With rents due and some paychecks coming up short due to lost hours during January's crippling snowstorm, Portland Mayor Ted Wheeler and Multnomah County Chair Deborah Kafoury are asking landlords to go easy on tenants who may find themselves in a financial bind, the Portland Business Journal reports.
In an open letter posted this morning, the two asked landlords to work with tenants rather than evict them now that this month's rent has come due. They noted that some renters may be facing paycheck shortfalls because of January's weather, which found businesses across the metro region closed and employees unable to make it into work.
"Many people in our community are bringing home incomplete paychecks this month because they couldn’t safely make it to work, because they faced sudden child-care burdens with schools shut down, or because their employers were shuttered during the worst of the weather. We should work together to ensure that being a few dollars short doesn’t lead to the trauma of homelessness," Kafoury and Wheeler wrote.
Rather than charge late fees or put tenants on an eviction track, the two asked landlords to find other solutions.
"For tenants who can show they worked fewer hours in January than in past months, we ask that landlords consider waiving late fees in February, and entering into voluntary payment plans to recover past due rent rather than issuing non-payment of rent notices and pursuing evictions."

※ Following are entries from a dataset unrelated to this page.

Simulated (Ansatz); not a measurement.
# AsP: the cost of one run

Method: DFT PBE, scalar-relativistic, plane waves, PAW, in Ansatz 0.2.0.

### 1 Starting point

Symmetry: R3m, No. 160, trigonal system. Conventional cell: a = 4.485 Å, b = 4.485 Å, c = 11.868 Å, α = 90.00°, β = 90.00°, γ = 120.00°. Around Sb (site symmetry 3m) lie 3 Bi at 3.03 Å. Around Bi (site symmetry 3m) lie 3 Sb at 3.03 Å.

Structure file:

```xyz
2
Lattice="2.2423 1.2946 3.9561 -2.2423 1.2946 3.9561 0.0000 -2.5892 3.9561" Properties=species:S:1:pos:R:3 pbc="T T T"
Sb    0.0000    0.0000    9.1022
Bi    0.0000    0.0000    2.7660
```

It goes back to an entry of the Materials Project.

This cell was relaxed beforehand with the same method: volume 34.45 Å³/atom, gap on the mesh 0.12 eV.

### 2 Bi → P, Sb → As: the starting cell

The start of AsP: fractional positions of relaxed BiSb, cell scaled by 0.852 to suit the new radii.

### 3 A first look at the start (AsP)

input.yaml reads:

The letter also listed how the city and county worked together during the snowstorm to open more than 700 emergency shelter spaces in community centers, churches and office buildings around the city. They also noted that, with a winter storm watch in effect through Friday, the city and county will again be opening warming shelters.
This year, the city, county and Home Forward have also provided $5.8 million in local, state and federal funding for a shared short-term rent assistance program.
"The close coordination and hundreds of community volunteers we saw during the storm shows us what our community can do when we come together," the letter closes. "We know we can continue working together now to improve lives."